Research Activities: Carolyn A. Smith

 

Research accomplishments in the past 36 months

Carolyn Smith combines training in social welfare and criminology as the foundation for her research on the intersection of family processes and patterns of adolescent development, with a specific focus on family violence, disruption in adult role transitions, and antisocial behavior. Of particular relevance to demographic research is her emphasis on the impact of family violence on major life-course transitions, including marriage and parenting in a subsequent generation. Her work on the mechanisms by which child maltreatment influences young adult antisocial behaviors, such as teenage parenthood, drug abuse, and gang membership, expands demographic knowledge on the role of the family in child development and in the intergenerational transmission of family violence. She is interested in family structure transitions and their impact on adolescents and has contributed to a recent report to OJJDP on this topic.
Smith has been one of the central participants in the Rochester Youth Development Study (RYDS) for many years, and she is a co-author of its book, Gangs and Delinquency in Developmental Perspective (2002), which won the 2003 Michael J. Hindelang Award from the American Society for Criminology. The Rochester study is a longitudinal study of poor youth begun 17 years ago. Its particular strength is that in contrast to many studies of gangs that sample gang members, the Rochester study sampled youth, so that the researchers have a demographically similar sample of one thousand, some of whom became gang members and some who did not. The research demonstrates that gang membership is important not only because gang members commit the most serious and violent delinquent acts, but also because gang membership facilitates teen pregnancy and school dropout. Gangs and Delinquency is one of the first books to take a population perspective to show the risk factors and antecedents of gang membership, as well as use a life-course perspective to show how gang membership is disruptive to normal adolescent development.
In 2005, Smith was awarded a 4-year NIDA grant to study the consequences of exposure to family violence using the Rochester data. She has several papers published or in press on this topic. A recent publication in Child Abuse and Neglect (2005) focuses on the often neglected topic of adolescent maltreatment and its impact. An article published in the premier French Canadian criminology journal Criminologie (2005) focuses on the impact of family violence on the life course of women.
Another significant accomplishment is Smith’s role in establishing and promoting the Child Welfare, Drug Abuse and Intergenerational Risk Center (CWDAIR) at the School of Social Welfare. The center’s goals are to encourage research on drug abuse in the child welfare population and its ramifications for child safety; and to provide research support through consultation, pilot projects, developmental infrastructure and proposal submission.

 

Externally funded research

The just described CWDAIR center, for which Smith serves as a Co-PI, has been funded for five years by NIDA starting in 2003. Smith is Co-PI on a proposal to NIDA, Drug Relapse Among Mothers, which has been resubmitted in October, 2006. Smith is also a PI on another NIDA-funded study initiated in 2005, Long Term Consequences of Exposure to Family Violence, which continues her work on family violence and its consequences within RYDS. Another project on which Smith is Co-PI (Life Course Continuity and Change in Antisocial Behavior) continues the basic RYDS research program, with data collection through to age 30 for a high-risk sample of urban males and females tracked since age 13. The research examines the impact of early risk factors and time-varying factors such as transitions along major life-course trajectories that include partner relationships and parenting.

 

Work in progress and pending/planned research projects.
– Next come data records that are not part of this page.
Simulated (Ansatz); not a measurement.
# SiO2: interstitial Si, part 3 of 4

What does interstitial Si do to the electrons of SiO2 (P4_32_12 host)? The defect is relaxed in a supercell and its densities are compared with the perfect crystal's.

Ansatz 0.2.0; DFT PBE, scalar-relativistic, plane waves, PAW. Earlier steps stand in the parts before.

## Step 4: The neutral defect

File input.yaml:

Smith has one NIH application pending. Otherwise, she will focus her scholarship on her funded projects to examine family violence and its consequences across two generations.

 

Contribution to the population research program

Smith’s research extends demographic interest in the family, childbearing, and adolescent development to include delinquent behavior and family violence. It relates directly to the CSDA themes of vulnerable populations and life-course transitions and represents an important link among criminal justice, social welfare and population studies at Albany. She is interested in the impact of family violence on life transitions and the impact of multiple transitions in family structure on young adult outcomes.

 

Use of infrastructure cores and activities

Smith’s research extends demographic interest in the family, childbearing, and adolescent development to include delinquent behavior and family violence. It relates directly to the CSDA themes of vulnerable populations and life-course transitions and represents an important link among criminal justice, social welfare and population studies at Albany. She is interested in the impact of family violence on life transitions and the impact of multiple transitions in family structure on young adult outcomes.